The implementation of this package mainly follows algorithms and references
given in Botsch et al.'s book on polygon mesh processing \cgalCite{botsch2010PMP}.

\subsection PMPDef Polygon Mesh
A \a polygon \a mesh is a consistent and orientable surface mesh, that can have
one or more boundaries.
The \a faces are simple polygons.
The \a edges are segments. Each edge connects two \a vertices,
and is shared by two faces (including the \a null \a face for boundary edges).
A polygon mesh can have any number of connected components, and also some self-intersections.
In this package, a polygon mesh is considered to have the topology of a 2-manifold.

\subsection PMPAPI API
This package follows the BGL API described in \ref chapterBGL.
It can thus be used either with `Polyhedron_3`, `Surface_mesh`, or
any class model of the concept `FaceGraph`. Each function or class of this package
details the requirements on the input polygon mesh.

BGL \ref namedparameters are used to deal with optional parameters.

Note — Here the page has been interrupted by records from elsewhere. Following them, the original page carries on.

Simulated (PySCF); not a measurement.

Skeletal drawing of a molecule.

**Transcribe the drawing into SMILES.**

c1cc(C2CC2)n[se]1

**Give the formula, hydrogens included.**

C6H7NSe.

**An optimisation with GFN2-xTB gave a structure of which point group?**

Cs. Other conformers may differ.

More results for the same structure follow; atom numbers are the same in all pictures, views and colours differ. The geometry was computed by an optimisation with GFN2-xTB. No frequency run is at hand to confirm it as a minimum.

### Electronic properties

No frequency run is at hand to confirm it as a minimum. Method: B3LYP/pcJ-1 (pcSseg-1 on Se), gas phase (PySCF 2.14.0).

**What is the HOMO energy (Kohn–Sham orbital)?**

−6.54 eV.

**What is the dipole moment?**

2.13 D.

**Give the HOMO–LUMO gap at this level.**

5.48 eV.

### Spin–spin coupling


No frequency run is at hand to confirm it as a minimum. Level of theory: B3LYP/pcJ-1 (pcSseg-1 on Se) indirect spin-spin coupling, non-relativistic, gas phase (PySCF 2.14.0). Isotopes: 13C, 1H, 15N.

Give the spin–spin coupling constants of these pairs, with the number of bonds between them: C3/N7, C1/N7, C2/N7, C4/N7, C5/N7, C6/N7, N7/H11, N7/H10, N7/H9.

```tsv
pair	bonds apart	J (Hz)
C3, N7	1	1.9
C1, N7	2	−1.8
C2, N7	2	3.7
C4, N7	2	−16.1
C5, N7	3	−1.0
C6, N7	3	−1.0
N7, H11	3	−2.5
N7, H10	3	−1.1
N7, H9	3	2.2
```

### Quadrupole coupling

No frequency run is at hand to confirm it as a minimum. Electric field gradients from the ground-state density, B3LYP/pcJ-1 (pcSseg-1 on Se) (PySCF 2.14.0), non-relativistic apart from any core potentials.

\subsection PMPOutline Outline
The algorithms described in this manual are organized in sections.
Section 2 describes \ref PMPMeshing algorithms, including triangulation of non-triangulated
meshes, refinement, optimization by fairing, and isotropic remeshing of triangulated surface meshes.
Section 3 lists the available, \ref PMPHoleFilling algorithms, which can possibly be combined with refinement and fairing.
Section 4 gives a list of \ref PMPPredicates that can be evaluated on the processed polygon
mesh, including point location and self intersection tests.
Tools for checking or fixing the \ref PMPOrientation are then described.
Section 5 deals with \ref PMPRepairing of polygon meshes and polygon soups.
Section 6 offers algorithms for \ref PMPNormalComp at vertices and on faces of a polygon mesh.
Section 7 describes a class that provides an operator able to compute intersections
of the a polygon mesh with arbitrary planes, called \ref PMPSlicer.
Section 8 deals with methods to compute \ref PMPConnectedComponents
of a polygon mesh, and discard the smallest ones.

\todo Section 9 provides some extensive examples of how a polygon mesh can be treated using this package.

****************************************
\section PMPMeshing Meshing

A surface patch can be refined by inserting new vertices and flipping edges to get a triangulation.
Using a criterion presented in \cgalCite{liepa2003filling},
the density of triangles near the boundary of the patch is approximated by the refinement function.
The validity of the mesh is enforced by flipping edges.
An edge is flipped only if the opposite edge does not exist in the original mesh
and if no degenerate triangles are generated.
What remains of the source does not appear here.